Renewable energy growth outweighs the US EPA’s new constraint on CO2 reductions
On June 30, in the case of West Virginia vs. the Environmental Protection Agency (EPA). the US Supreme Court struck down the EPA’s Clean Power Plan, limiting the agency’s authority to cap CO2 emissions to address climate change. The decision will significantly inhibit the EPA’s ability to limit Greenhouse Gas emissions from the power sector and is likely to impede the United States’ goal of decarbonizing the electricity markets by 2035.
The decision was a blow to many US citizens concerned with climate change and advocates of clean energy. The mainstream media broadly covered this as a major set-back. However, there are many reasons to be hopeful, as demand, market forces, higher efficiencies and cost reductions in the renewable energy sector are driving unprecedented growth and deployment in the United States without EPA mandates, and the same trends are occurring worldwide.
In the United States, more than 6,619 MW of wind, solar and storage was installed in the first quarter of 2022 alone, according to the American Clean Power Association (ACP). This was the most capacity ever installed in a yearly first quarter. Solar and wind were nearly equal with 56 new utility-scale solar projects coming online in 2021, for a total of 2,997 MW. Ten new wind projects came online, totaling 2,865 MW. Finally, the industry installed 24 new battery storage projects with a total capacity of 758 MW/2,537 MWh.

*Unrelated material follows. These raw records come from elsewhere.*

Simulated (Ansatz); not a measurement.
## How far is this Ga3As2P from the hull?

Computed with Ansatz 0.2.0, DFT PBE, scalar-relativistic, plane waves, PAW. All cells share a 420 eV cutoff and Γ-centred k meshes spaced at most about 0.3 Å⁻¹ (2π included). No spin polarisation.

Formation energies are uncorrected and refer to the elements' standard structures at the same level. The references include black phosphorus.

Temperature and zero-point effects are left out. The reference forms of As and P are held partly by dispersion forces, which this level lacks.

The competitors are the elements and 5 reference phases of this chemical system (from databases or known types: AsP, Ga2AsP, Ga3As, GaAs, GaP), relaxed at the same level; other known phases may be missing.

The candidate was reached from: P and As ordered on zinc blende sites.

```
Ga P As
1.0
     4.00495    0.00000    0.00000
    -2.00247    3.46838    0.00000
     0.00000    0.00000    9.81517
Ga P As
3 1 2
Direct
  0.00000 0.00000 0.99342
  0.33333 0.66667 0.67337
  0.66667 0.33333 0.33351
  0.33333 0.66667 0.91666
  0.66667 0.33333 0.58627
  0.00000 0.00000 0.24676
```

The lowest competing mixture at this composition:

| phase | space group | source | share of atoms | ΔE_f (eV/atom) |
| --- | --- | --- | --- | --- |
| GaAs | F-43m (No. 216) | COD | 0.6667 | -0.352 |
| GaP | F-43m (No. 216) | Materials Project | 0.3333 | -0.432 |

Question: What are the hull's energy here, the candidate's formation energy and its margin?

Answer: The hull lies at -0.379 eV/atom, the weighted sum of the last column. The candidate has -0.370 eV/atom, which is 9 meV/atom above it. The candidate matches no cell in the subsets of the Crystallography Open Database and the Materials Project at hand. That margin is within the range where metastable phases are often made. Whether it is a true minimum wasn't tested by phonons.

The pipeline of projects in advanced stages of development continues to hover at sky-high levels with 23,346 MW of wind (including 17,458 MW offshore), 48,492 MW of solar (of that over 21,497 MW is under construction), and 14,701 MW of energy storage.
Renewables supplied a record 24.5% of electricity in the United States through to April, versus 21.6% a year earlier, with the sector on track to exceed forecast performance for 2022, according to the latest figures out of the Energy Information Administration (EIA). The agency forecasts that renewables will produce 22% of the nation’s power in 2022, up one percentage point from a year earlier. It estimates wind will provide 9% and solar 4%.
Globally, the news is equally encouraging. Almost two-thirds or 163 GW of newly installed renewable power globally in 2021 had lower costs than the world’s cheapest coal-fired option in the G20, according to a report released July 2022 by the International Renewable Energy Agency (IRENA).
The global weighted average levelized cost of electricity (LCOE) of new onshore wind projects added in 2021 fell by 15%, year‑on‑year, to USD 0.033/kWh, while that of new utility-scale solar PV fell by 13% year-on-year to USD 0.048/kWh and that of offshore wind declined 13% to USD 0.075/kWh, according to IRENA’s study.
Notably, those falling prices were despite rising materials and equipment costs. Those rising prices are not stopping developers around the world from bidding into power and renewables auctions at unprecedented prices. Witness in offshore wind, where much of RCG’s advisory work is intensely focused and covered in the recently released Global Offshore Wind Annual Market Report (see GRIP).
In the United Kingdom, the recent CFD AR4 auctions in early July this year resulted in 7 GW of offshore wind capacity contracted for upcoming builds at electricity strike prices of GBP 37.35/MWh in 2012 prices, approximately GBP 47.06/MWh (USD 56.57/MWh) in today’s prices. That is cheaper than most onshore wind is contracting for in the UK, US, and elsewhere globally. RCG compiled the graphic below, which shows a steady march downward when contracts are awarded.
Exhibit: UK offshore wind auction price reductions (source: RCG)
The only price outlier in the UK’s AR4 auctions was TwinHub at GBP 87.30/MWh in 2012 prices, or GBP 110.01/MWh (USD 132.25/MWh) in today’s prices, which itself is a notable achievement since it is a floating offshore wind project. While it may be a small project, it shows commercial success and that the cost reduction journey is well on its way for a technology that many have doubted in recent years could achieve either.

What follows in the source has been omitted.